You are viewing a plain text version of this content. The canonical link for it is here.
Posted to user@hbase.apache.org by Amit Sela <am...@infolinks.com> on 2013/11/19 14:40:18 UTC

Bulk load fails to identify pre-split regions

Hi all,
I'm using HBase 0.94.2 (and Hadoop 1.0.4).
I'm using bulk load on daily basis for over a year with no problem.
I recently moved to an OSGi client, and that required some changes.
One of tha changes I made is a fix to what seems like a bug that I
described in https://issues.apache.org/jira/browse/HBASE-9682
While running some tests I executed bulk load (with pre-splitting) a few
times and in one of the times it seems that bulk load didn't identify the
pre-split regions and loaded the HFiles into 2 new regions (instead of 19
pre-split). What's even worse is that it made a mess of lexicographical
order of start/end keys in those regions.

for example:
if pre-split reginos start/end keys were:
Start                 End
                          1
  1                      2
  2                      3
  3

It turned to:
Start                 End
                        new1
  1                      2
  new1
  2                      3
  3

So that even scanning over those regions is impossible.

I'm having hard time recreating this behavior so I'm not sure it's the fix
I did (also described in the Jira comments).

Any ideas ?

Thanks,

Amit

Re: Bulk load fails to identify pre-split regions

Posted by Amit Sela <am...@infolinks.com>.
So far no issues after running in production for over a week now.

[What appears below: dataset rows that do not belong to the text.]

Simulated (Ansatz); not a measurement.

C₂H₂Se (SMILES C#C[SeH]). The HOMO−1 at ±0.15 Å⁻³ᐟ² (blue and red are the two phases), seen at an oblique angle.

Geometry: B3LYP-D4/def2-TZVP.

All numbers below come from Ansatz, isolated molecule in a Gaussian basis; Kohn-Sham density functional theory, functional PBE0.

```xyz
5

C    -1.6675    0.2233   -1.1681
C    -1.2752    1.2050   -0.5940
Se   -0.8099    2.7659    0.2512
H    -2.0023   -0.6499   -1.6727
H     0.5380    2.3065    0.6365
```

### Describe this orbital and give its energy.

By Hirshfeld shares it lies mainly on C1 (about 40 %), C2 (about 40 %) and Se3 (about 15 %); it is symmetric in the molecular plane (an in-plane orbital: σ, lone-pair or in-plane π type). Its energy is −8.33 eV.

I didn't commit any patches to the JIRA I opened because I have more
changes in Algorithm on my environment (the other change I have is another
bug fix that is related to GZ configuration and was fixed in later versions
- I'm running with this change for over a year in production with no
issues).
So if I will publish a patch based on "svn diff" it would have more changes
- however, I did describe my changes in the JIRA as a possible fix.

Since I didn't encounter this issue again, the only guess I have is that it
might be related to the fact that I executed bulk load after bulk load (5
or 6 times)...

Thanks.



On Mon, Nov 25, 2013 at 11:42 PM, Ted Yu <yu...@gmail.com> wrote:

> Amit:
> bq. One of tha changes I made is a fix to what seems like a bug
>
> I don't see an attachment to HBASE-9682 so cannot tell whether the change
> was related to what you described.
>
> Have you encountered the problem since last week ?
>
> Cheers
>
>
> On Tue, Nov 19, 2013 at 9:40 PM, Amit Sela <am...@infolinks.com> wrote:
>
> > Hi all,
> > I'm using HBase 0.94.2 (and Hadoop 1.0.4).
> > I'm using bulk load on daily basis for over a year with no problem.
> > I recently moved to an OSGi client, and that required some changes.
> > One of tha changes I made is a fix to what seems like a bug that I
> > described in https://issues.apache.org/jira/browse/HBASE-9682
> > While running some tests I executed bulk load (with pre-splitting) a few
> > times and in one of the times it seems that bulk load didn't identify the
> > pre-split regions and loaded the HFiles into 2 new regions (instead of 19
> > pre-split). What's even worse is that it made a mess of lexicographical
> > order of start/end keys in those regions.
> >
> > for example:
> > if pre-split reginos start/end keys were:
> > Start                 End
> >                           1
> >   1                      2
> >   2                      3
> >   3
> >
> > It turned to:
> > Start                 End
> >                         new1
> >   1                      2
> >   new1
> >   2                      3
> >   3
> >
> > So that even scanning over those regions is impossible.
> >
> > I'm having hard time recreating this behavior so I'm not sure it's the
> fix
> > I did (also described in the Jira comments).
> >
> > Any ideas ?
> >
> > Thanks,
> >
> > Amit
> >
>

Re: Bulk load fails to identify pre-split regions

Posted by Ted Yu <yu...@gmail.com>.
Amit:
bq. One of tha changes I made is a fix to what seems like a bug

I don't see an attachment to HBASE-9682 so cannot tell whether the change
was related to what you described.

Have you encountered the problem since last week ?

Cheers


On Tue, Nov 19, 2013 at 9:40 PM, Amit Sela <am...@infolinks.com> wrote:

> Hi all,
> I'm using HBase 0.94.2 (and Hadoop 1.0.4).
> I'm using bulk load on daily basis for over a year with no problem.
> I recently moved to an OSGi client, and that required some changes.
> One of tha changes I made is a fix to what seems like a bug that I
> described in https://issues.apache.org/jira/browse/HBASE-9682
> While running some tests I executed bulk load (with pre-splitting) a few
> times and in one of the times it seems that bulk load didn't identify the
> pre-split regions and loaded the HFiles into 2 new regions (instead of 19
> pre-split). What's even worse is that it made a mess of lexicographical
> order of start/end keys in those regions.
>
> for example:
> if pre-split reginos start/end keys were:
> Start                 End
>                           1
>   1                      2
>   2                      3
>   3
>
> It turned to:
> Start                 End
>                         new1
>   1                      2
>   new1
>   2                      3
>   3
>
> So that even scanning over those regions is impossible.
>
> I'm having hard time recreating this behavior so I'm not sure it's the fix
> I did (also described in the Jira comments).
>
> Any ideas ?
>
> Thanks,
>
> Amit
>